Pandas Series

Pandas Series#

This tutorial introduces the fundamental building block of pandas, the Series. By the end of this section, you will learn how to create different types of Series, subset them, modify them, and summarize them.

What is a Series?#

In the simplest terms, a Series is an ordered collection of values, generally all the same type. As examples of what you can do with a series, you can have a Series that contains the ages of everyone in your class (a numeric Series), or a Series of all the names of people in your family (a string Series).

This may sound familiar: isn’t that how we described numpy vectors (i.e. one-dimensional numpy arrays)? Yes! In fact, Series are basically one-dimensional numpy arrays with lots of extra features added on top of them. As we’ll see, almost everything you could do with a numpy array you can do with a Series; Series can just do more. In particular, the Series provides the option to use an explicit index (rather than only using the row numbers), as well as some querying and analysis tools which we’ll discuss through this course.

Series are central to pandas because pandas was designed for statistics, and Series are a perfect way to collect lots of different observations of a variable. We’ll see that the apex of pandas functionality which is found in DataFrames is essentially a collection of Series. Understanding Series will enable you to better understand DataFrames and their value for programming for data science.

Creating a series#

There are lots of ways to create Series, but the easiest is to just pass a list or an array to the pd.Series constructor.

To illustrate, let me tell you about a week at the zoo I wish I owned. Here’s what attendance looked like at my zoo last week:

Day of Week	Attendees
Monday	132 people
Tuesday	94 people
Wednesday	112 people
Thursday	84 people
Friday	254 people
Saturday	322 people
Sunday	472 people

Let’s make a Series for this attendance pattern:

import pandas as pd  # We have to import pandas to use Series!

attendance = pd.Series([132, 94, 112, 84, 254, 322, 472])
attendance

  132
   94
  112
   84
  254
  322
  472
dtype: int64

Indices#

One of the fundamental differences between numpy arrays and Series is that all Series are associated with an index. An index is a set of labels for each observation in a Series. If you don’t specify an index when you create a Series, pandas will create a default index that just labels each row with its initial row number, but you can specify an index if you want. When we explored lists and numpy arrays, we also encountered indices that were used to access individual elements. For 2-dimensional arrays or less, these were essentially the row numbers. These implicit indices of the row numbers are also options in Series, but there’s the option to explicitly label your indices in ways that can make your data easier to analyze.

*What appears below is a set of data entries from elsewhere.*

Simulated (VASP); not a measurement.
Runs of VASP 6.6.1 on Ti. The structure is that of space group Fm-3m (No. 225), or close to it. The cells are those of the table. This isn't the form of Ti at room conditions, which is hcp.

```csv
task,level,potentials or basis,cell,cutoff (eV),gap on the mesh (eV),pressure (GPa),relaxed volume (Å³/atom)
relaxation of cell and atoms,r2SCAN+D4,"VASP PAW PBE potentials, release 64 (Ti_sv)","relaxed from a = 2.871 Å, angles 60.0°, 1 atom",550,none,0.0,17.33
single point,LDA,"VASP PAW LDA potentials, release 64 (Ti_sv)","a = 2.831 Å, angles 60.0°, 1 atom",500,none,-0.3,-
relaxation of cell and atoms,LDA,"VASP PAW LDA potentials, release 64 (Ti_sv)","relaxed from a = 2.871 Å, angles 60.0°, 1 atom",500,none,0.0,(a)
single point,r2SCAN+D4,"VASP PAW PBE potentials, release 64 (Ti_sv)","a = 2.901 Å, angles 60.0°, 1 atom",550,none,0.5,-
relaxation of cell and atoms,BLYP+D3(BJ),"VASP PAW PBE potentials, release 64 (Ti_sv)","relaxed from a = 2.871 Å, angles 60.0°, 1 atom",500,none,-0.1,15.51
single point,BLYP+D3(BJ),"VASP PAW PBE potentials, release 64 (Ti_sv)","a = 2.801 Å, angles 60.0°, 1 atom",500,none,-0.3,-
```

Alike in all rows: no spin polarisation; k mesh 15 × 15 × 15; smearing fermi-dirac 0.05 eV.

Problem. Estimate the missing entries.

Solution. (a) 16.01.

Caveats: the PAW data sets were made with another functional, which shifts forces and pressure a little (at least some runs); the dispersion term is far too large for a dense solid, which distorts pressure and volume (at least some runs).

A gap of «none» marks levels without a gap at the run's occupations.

In the case below, for example, we know that these entries are associated with different days of the week, so let’s specify an index for our attendance Series:

attendance = pd.Series(
    [132, 94, 112, 84, 254, 322, 472],
    index=[
        "Monday",
        "Tuesday",
        "Wednesday",
        "Thursday",
        "Friday",
        "Saturday",
        "Sunday",
    ],
)
attendance

Monday       132
Tuesday       94
Wednesday    112
Thursday      84
Friday       254
Saturday     322
Sunday       472
dtype: int64

Now as we see the rows are labeled with days of the week on the left side, rather than with initial row numbers.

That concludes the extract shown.